Operating Partner
An operating partner is an experienced operator who supports a fund or portfolio companies on execution, strategy, and value creation.
Allocator relevance: A value creation signal—operating capability can differentiate returns, especially in private equity and growth strategies.
Expanded Definition
Operating partners bring functional expertise (go-to-market, finance, manufacturing, talent) and help portfolio companies execute improvement plans. In some firms, operating partners are deeply integrated into underwriting; in others, they are support resources post-investment. The role structure (full-time vs advisor, involvement level, incentives) affects how much value they truly add.

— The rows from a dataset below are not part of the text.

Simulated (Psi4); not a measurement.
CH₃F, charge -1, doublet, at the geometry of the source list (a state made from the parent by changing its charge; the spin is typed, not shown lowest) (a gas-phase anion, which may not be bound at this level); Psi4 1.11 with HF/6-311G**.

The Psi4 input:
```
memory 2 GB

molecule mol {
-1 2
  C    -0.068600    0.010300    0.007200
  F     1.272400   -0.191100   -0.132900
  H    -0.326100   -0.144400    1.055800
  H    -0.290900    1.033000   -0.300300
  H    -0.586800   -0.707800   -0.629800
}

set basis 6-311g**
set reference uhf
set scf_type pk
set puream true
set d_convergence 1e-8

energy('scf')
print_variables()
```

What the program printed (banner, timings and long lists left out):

Allocators evaluate operating partner teams as part of the manager’s platform strength and repeatability of value creation.
How It Works in Practice
Operating partners may participate in diligence, build 100-day plans, recruit executives, optimize operations, and help position for exit. They often provide a bridge between GP strategy and real-world execution.
Decision Authority and Governance
Operating partners typically do not have final investment authority, but they can materially influence underwriting assumptions and the feasibility of value creation plans.
Common Misconceptions
- Operating partners automatically improve performance.
- A large operating team means deep support (engagement level matters).
- Operating partner branding is the same as operating partner impact.
Key Takeaways
- Impact depends on integration into diligence and portfolio work.
- Incentives and time allocation determine real value.
- Strong operating capability can reduce execution risk.